A new study by economists at the University of California, Berkeley, and Oregon State University suggests that the U.S. housing crisis that started in 2007 and eventually led to a worldwide financial crisis was triggered by rapidly rising gas prices.

Economic bubbles have a long history – from the Dutch tulip mania in the 1600s to this latest housing bubble – and many factors can cause them to inflate, the researchers say.

But little is known about what actually triggers a bubble to burst.

“The key word is, ‘triggered,'” said JunJie Wu, an OSU economist and one of the authors of the paper. “This theory recognizes the role of subprime mortgages and lax lending practices as inflating the housing bubble, but high gasoline prices provided the trigger that burst the bubble.”

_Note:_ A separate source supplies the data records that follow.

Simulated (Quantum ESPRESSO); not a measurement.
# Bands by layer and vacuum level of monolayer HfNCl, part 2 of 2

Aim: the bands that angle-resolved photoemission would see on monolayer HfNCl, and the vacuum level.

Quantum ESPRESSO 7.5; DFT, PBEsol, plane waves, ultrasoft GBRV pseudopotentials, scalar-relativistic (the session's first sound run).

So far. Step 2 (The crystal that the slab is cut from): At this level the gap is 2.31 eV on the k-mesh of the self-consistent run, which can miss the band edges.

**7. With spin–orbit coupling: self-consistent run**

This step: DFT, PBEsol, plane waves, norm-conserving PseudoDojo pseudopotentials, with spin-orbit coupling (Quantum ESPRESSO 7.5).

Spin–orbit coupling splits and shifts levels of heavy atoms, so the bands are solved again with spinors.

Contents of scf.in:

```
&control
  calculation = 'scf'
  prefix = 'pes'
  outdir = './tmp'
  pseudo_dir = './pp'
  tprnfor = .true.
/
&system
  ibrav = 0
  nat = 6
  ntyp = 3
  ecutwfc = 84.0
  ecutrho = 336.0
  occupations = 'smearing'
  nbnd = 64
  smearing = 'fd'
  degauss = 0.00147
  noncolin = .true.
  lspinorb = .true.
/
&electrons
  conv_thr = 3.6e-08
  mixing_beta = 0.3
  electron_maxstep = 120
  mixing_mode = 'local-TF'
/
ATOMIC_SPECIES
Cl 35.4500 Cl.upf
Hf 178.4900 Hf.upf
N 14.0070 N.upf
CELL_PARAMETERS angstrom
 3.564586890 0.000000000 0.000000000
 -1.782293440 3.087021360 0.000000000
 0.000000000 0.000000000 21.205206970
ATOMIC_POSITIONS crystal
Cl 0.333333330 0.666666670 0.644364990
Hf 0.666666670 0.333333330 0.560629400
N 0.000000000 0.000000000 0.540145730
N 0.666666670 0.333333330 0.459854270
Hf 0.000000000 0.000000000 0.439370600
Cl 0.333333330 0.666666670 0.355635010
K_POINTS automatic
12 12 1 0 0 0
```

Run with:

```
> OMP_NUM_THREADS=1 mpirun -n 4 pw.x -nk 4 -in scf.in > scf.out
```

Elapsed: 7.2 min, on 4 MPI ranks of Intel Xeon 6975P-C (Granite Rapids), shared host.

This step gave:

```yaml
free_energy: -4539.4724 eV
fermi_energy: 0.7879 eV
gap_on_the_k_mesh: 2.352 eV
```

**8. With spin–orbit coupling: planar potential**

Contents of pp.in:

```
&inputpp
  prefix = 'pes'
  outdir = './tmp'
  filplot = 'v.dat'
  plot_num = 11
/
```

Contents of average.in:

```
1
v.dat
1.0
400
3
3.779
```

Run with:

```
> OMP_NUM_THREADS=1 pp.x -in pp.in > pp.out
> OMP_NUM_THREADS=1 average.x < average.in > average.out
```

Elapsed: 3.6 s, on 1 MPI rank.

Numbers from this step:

According to Wu and his fellow authors, Steven Sexton and David Zilberman, both economists from U.C. Berkeley, there is general agreement that the collapse of the housing market initiated the 2007 financial crisis. But there is no consensus on what prompted the housing market collapse.

In their study, the authors show how low gas prices during the housing boom, in combination with easy access to credit and new mortgage products, made suburban houses affordable to a new class of homeowners characterized by low incomes, high leverage, low credit worthiness and long work commutes.

“As a result,” Wu said, “housing markets were vulnerable.”

When oil prices more than doubled between late 2006 and 2008, sending gas prices to $4.15 per gallon, the calculus of suburban living changed, according to the researchers. High commute costs made suburban homes less valuable and mortgages less affordable for low-income homeowners. Some households could no longer meet mortgage obligations and others walked away from mortgage debt that exceeded the deflated market values of their homes.

“The real-estate mantra is ‘location, location, location,'” Wu said. “If you find yourself in a location that is far from your work and transportation costs rise suddenly, that location can lower the value of your house.”

The housing boom that began in the late 1990s, and the half-century of suburbanization that preceded it, produced a housing stock that by 2006 was particularly vulnerable to gas price shocks, according to the authors. Cheap and easy credit made owning a home possible for more households of limited means than at any other time in U.S. history.

Many suburban homes were located away from business centers and they tended to be in excess supply. Exurban areas grew twice as fast as metropolitan areas and as a consequence, commute durations grew. From 1970 to 2006, average vehicle miles traveled climbed 177 percent.

The researchers contend that a doubling of gas prices relative to historic averages made mortgage payments unaffordable for some, particularly for low-income households, and that mortgage default rates were higher in commuter towns.

The researchers considered only the impact of rising U.S. gasoline prices in this analysis, and they are quick to recognize many complex influences on the price of gas, including the global rise of the middle class and political unrest in oil-producing nations.

Does their research have implications for the current rise in gas prices?

“I expect that high gas prices will slow the economic recovery in general and the recovery of housing markets in particular,” Wu said, “especially for communities tied to high transportation costs.”

The paper, “How High Gas Prices Triggered the Housing Crisis: Theory and Empirical Evidence,” was published in February 2012 by the University of California Center for Energy and Environmental Economics.